Identity Meltdown
Kim Cameron remixes some recent press coverage of the declining trust in e-commerce, a trend he calls identity meltdown.
I first became interested in this topic in 1992, when I found it possible to transfer all of my money from one state to another with some very superficial identity checks performed by the destination bank (and no verification at the source). When I demanded that the bank close this obvious security hole, or else indemnify me (after transferring my money of course), I was shocked to find that they had no intention of protecting me from fraud, and did not consider it their responsibility if their shoddy identity checks resulted in fraud to me.
I’ve blogged about this trend several times over the past five years, and while technological solutions are promising, these technological solutions shouldn’t even be necessary. Here is my skeleton argument:
- If the banks demanded much better identification before opening bank accounts or lines of credit, many of these attacks would be stopped dead. As it is, the banks have no incentive to do this, because they are not held responsible for the theft.
- If congress were to pass a law requiring that banks be held responsible for shoddy identification practices (as they would be held responsible for other security breaches), they would have a financial incentive to stop trusting poor tokens of identity.

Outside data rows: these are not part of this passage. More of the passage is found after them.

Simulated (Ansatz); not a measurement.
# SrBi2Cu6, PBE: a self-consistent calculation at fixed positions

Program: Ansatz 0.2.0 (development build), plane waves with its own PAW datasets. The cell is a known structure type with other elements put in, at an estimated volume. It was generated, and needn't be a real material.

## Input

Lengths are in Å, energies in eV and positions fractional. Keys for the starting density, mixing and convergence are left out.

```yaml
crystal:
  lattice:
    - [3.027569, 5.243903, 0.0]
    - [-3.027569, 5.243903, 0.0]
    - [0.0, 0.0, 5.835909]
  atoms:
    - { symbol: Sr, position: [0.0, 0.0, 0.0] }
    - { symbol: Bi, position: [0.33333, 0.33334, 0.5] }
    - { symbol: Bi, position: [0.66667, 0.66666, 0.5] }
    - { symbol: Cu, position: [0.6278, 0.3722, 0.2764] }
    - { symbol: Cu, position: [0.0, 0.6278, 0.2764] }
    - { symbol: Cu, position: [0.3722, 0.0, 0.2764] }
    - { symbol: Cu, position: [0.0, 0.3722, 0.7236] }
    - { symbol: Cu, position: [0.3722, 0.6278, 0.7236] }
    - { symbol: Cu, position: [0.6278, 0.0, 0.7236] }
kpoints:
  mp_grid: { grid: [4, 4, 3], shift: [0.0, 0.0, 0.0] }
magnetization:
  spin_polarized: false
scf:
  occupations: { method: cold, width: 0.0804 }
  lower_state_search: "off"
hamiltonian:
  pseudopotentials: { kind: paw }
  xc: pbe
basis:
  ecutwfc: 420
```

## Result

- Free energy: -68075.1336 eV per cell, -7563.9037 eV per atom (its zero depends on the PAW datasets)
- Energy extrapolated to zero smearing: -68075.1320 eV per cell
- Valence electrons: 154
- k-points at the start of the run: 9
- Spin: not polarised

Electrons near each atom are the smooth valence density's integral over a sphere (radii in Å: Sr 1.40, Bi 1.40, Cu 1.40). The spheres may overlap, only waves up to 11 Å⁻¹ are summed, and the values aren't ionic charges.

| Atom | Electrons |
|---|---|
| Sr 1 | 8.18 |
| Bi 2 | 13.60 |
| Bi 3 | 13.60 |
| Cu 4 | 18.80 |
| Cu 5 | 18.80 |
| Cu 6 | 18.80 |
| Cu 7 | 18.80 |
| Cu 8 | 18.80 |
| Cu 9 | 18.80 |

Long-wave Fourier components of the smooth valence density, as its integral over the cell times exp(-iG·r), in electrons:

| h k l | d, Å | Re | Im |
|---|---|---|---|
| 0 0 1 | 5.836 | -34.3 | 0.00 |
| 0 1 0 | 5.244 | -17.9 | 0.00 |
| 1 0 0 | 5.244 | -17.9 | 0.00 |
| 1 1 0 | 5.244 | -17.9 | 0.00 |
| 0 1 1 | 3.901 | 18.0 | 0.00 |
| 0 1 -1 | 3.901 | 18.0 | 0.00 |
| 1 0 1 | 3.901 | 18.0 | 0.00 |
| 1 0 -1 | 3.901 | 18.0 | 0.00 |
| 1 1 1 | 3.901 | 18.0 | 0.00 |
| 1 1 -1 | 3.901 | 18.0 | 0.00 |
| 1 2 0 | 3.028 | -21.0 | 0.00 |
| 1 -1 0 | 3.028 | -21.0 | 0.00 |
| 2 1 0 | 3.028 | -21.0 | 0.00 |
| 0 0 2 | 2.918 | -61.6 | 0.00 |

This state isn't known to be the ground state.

- This situation is unlikely to change. While I think it is possible to stop identity theft by holding responsible the financial institutions, there is another way. The groundswell of people crying out for a solution to identity fraud can be used to justify legislation of more systemic changes such as national ID. National ID is desirable to groups such as FBI, homeland security, and of course financial institutions. Solving the problem by penalizing financial institutions would leave lawmakers with little political leverage to push national ID.